OPINION: Double whammy of concerns in Philippine Football

This past weekend has been quite an eventful one for “The Beautiful Game” in the Philippines.


With just exactly a week ahead of the kickoff of the Philippine Premier League (PPL), the Philippine Football Federation released an official statement that three clubs, namely Mendiola FC, Philippine Air Force FC, and Espana United have been denied licenses that would technically forfeit their participation in the upcoming league.

The decision can be considered a major concern for now especially for fans as it would mean that the pool competitors in the upcoming domestic league is now further lessened down to five.

Five is such a low number when it comes to competing clubs in a tournament. That’s only one team more for an outright semifinal stage, while two more compared to an outright podium finish. If this proceeds which such a number of teams, then this league is going to be – sorry for the word- nothing else but farce. Chances are, even most school-level intramural tourneys may even boast more teams.

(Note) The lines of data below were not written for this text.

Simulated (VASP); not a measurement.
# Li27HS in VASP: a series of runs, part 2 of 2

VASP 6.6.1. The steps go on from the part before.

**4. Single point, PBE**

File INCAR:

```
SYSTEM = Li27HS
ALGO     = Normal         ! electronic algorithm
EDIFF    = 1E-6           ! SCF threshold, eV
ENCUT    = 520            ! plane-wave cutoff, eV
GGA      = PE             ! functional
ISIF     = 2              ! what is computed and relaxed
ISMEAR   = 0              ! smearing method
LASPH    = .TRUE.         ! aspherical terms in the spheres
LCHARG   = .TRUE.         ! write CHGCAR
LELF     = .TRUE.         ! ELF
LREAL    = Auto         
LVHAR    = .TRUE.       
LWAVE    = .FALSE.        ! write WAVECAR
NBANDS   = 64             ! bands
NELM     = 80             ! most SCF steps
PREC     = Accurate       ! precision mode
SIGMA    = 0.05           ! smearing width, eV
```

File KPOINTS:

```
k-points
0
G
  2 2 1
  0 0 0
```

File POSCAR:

So, will the PPL proceed with just five teams then? Most probably not. Contingencies could come into play for the league to push through with the initial seven clubs (which is already quite a few).

It will be quite an interesting next few days as the PPL gets closer to commencing its maiden season, and the few football fans in the country are surely on a high in terms of the anticipation for the wrong reasons (but it still generates interest, probably).

Also, many fans seem to be pointing the finger to PFF for this issue, but there could be some legitimate reasons behind the denial of licenses. The PPL is still not giving an official statement regarding it and is not airing any reflex negative reactions so they maybe are aware and receptive of the federation’s decision.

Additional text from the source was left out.